Sisters with Transistors: Hidden heroines of electronica
Review: Impeccable documentary retrieves the stories of female musical pioneers
Maryanne Amacher in Sisters with Transistors. Photograph: Peggy Weil
Film Title: Sisters With Transistors
Director: Lisa Rovner
Starring: Laurie Anderson, Clara Rockmore, Daphne Oram, Bebe Barron, Pauline Oliveros, Delia Derbyshire, Maryanne Amacher, Eliane Radigue, Suzanne Ciani, Laurie Spiegel
Running Time: 86 min
“Why have there been no ‘great’ women composers?” asked accordionist and experimental musician Pauline Oliveros in a 1970 New York Times essay. Why indeed, wonders Sisters With Transistors.
Many people may be familiar with Delia Derbyshire, the electronic music pioneer who composed the theme of Doctor Who in 1963 as part of her duties with the BBC Radiophonic Workshop. But how much do you know about Clara Rockmore, the Lithuanian virtuoso who became the first theremin star and who assisted its inventor with the instrument’s design?

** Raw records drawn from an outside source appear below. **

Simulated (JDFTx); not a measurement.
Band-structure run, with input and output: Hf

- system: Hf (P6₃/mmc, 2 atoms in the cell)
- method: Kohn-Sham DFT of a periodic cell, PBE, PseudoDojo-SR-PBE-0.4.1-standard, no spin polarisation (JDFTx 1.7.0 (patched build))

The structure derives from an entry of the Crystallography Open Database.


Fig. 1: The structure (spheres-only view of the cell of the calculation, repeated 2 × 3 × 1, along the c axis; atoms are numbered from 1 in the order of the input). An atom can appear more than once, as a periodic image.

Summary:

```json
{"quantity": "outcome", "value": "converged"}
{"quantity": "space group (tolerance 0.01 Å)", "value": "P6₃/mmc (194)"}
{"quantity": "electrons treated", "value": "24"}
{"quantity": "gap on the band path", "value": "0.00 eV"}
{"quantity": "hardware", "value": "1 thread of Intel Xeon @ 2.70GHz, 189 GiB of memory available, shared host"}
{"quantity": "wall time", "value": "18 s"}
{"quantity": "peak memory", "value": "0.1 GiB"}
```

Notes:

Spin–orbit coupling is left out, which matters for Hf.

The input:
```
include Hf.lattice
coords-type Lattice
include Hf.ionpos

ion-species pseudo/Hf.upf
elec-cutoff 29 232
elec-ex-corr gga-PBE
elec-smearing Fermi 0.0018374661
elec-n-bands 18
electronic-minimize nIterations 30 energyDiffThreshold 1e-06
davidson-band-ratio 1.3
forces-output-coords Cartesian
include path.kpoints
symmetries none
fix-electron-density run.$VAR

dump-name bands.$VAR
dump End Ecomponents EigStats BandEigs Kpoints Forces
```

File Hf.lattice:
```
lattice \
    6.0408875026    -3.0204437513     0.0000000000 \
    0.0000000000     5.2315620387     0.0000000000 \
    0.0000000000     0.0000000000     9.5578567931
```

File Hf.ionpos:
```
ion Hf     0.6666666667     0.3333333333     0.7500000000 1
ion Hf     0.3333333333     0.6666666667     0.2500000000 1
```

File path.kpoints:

Or Daphne Oram, a classical pianist who became one of the founders of the same Radiophonic Workshop? Or Maryanne Amacher, a student of Karlheinz Stockhausen and an installation artist who composed using sounds generated inside the ear that are only clearly audible to the hearer? These and other fascinating talents are chronicled in Lisa Rovner’s impeccable documentary.
As Laurie Spiegel, whose composition features on the Golden Record, a disc that accompanied both Voyager probes, recounts: “We women were especially drawn to electronic music when the possibility of a woman composing was in itself controversial. Electronics let us make music that could be heard by others without having to be taken seriously by the male-dominated establishment.”
It’s ironic that this wonderful film bills itself as an “untold story”. Electronica may have been a refuge for many classically trained female musicians, hoping to break away from a male-dominated profession, yet these women have still been sidelined and forgotten by the medium they shaped and willed into existence.
There are notable exceptions, of course. Suzanne Ciani, new age and early electronic adopter, has been nominated for a Grammy five times. Éliane Radigue, one of the first sound engineers to incorporate tape feedback technique, was sponsored by the French government in her endeavours to fashion an epic Buddhist cycle dedicated to Milarepa, the Tibetan yogi.
There’s nary a dull moment – nor a dull character – in this gripping history. Narrator Laurie Anderson is our amiable guide.